Certainly the Government's Mutuality for the next Millennium proposals might better have been presented by Virginia Bottomley than Angela Knight. As Heritage Secretary, Mrs Bottomley is at least meant to tend those threatened corners that everyone wants to keep forever England. Given the alarming rate at which societies have been abandoning mutuality and opting for conversion to quoted company status, the Heritage Secretary's time may yet come.

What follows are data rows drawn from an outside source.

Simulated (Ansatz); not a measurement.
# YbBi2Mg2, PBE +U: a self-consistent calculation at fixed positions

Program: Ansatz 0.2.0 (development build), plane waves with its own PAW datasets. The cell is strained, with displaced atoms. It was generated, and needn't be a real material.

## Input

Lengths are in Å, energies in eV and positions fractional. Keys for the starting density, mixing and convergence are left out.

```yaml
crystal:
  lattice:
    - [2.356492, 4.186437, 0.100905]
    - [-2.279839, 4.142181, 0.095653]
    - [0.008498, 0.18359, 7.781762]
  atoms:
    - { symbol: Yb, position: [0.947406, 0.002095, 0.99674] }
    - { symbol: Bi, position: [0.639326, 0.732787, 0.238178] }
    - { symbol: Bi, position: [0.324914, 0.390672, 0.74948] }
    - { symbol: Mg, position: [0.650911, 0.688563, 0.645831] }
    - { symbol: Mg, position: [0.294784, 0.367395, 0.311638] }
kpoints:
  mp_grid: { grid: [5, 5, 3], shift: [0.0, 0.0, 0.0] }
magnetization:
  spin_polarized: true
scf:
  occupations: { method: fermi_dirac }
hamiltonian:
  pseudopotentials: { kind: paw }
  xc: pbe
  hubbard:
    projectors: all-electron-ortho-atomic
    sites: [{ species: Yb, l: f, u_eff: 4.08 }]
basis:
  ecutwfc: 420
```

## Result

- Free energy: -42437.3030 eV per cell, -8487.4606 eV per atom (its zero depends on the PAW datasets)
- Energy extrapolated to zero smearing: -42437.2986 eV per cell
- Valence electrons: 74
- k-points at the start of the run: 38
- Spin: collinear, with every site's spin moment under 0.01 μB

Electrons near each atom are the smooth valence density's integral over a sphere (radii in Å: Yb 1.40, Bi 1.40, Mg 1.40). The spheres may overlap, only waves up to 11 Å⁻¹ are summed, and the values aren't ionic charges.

For the moment, though, it is Angela Knight at the Treasury who is hoping to hold back the tide by offering societies which soldier on a bit more freedom of manoeuvre and some protection from the big, bad world of competition outside. The Government wants the stalled process of mergers between building societies kick-started again in the hope that this might produce some powerful mutuals to revitalise the movement. The trouble is that any society that announces a merger is as likely as not to be picked off by predator banks offering tempting windfall profits to their members. Hence the suggestion of a one-year moratorium for merging societies, shielding them from predatory advances so they can consult their members in peace and quiet.

But just how is this meant to work in practice? Mrs Knight clearly does not know. If the Bradford & Bingley and Northern Rock, say, were to announce a merger, does this mean Barclays would not be allowed to tell members what sort of alternative deal they might get? Takeover rules are usually designed to protect the rights of investors. Mrs Knight's half-baked suggestion appears, by contrast, designed more to protect building society directors.

Retail financial services in this country have undergone dramatic change in recent years. Competition is intense, and increasing. To survive, building societies must be able to compete on the market's terms, by offering the best deals. This Government, of all, should know that. In the end, it will be market forces, not legislation, that shapes the future of this industry. That would be true even if this draft Bill makes it onto the statute books, which looks a long shot given the likely timing of the next election.

Unlocking value at Pearson

Pearson is a fine company in many respects with some wonderful assets. Like all big companies, however, it occasionally has embarrassments. Right now there could be a big one developing in its midst. It is called Mindscape. However good Pearson's general record in acquisition making might be, this one looks like turning into a real howler.

On the whole, Pearson's acquisition strategy has been well thought out. It has moved impressively to extend its television programming, notably through the acquisition of Thames Television, Grundy Worldwide, and ACI, all of which have added to profits. Publishing has been expanded through the $580m acquisition of HarperCollins's educational publishing operation, injecting better balance into its range of products for schools and universities.

However, Mindscape, a publisher of CD-Roms, cartridges and floppy discs, for which Pearson paid a handsome pounds 312m in 1994, falls into an altogether different category. This was always meant to be a long term acquisition, a bet on the future. Nonetheless it was also meant to at least break even last year. That is certainly what Pearson told the City to expect. As it is, Mindscape lost pounds 6.9m.

When Pearson carefully warned analysts as recently as December 1995 that operating profits were likely to be below City estimates, it uttered not a word about Mindscape.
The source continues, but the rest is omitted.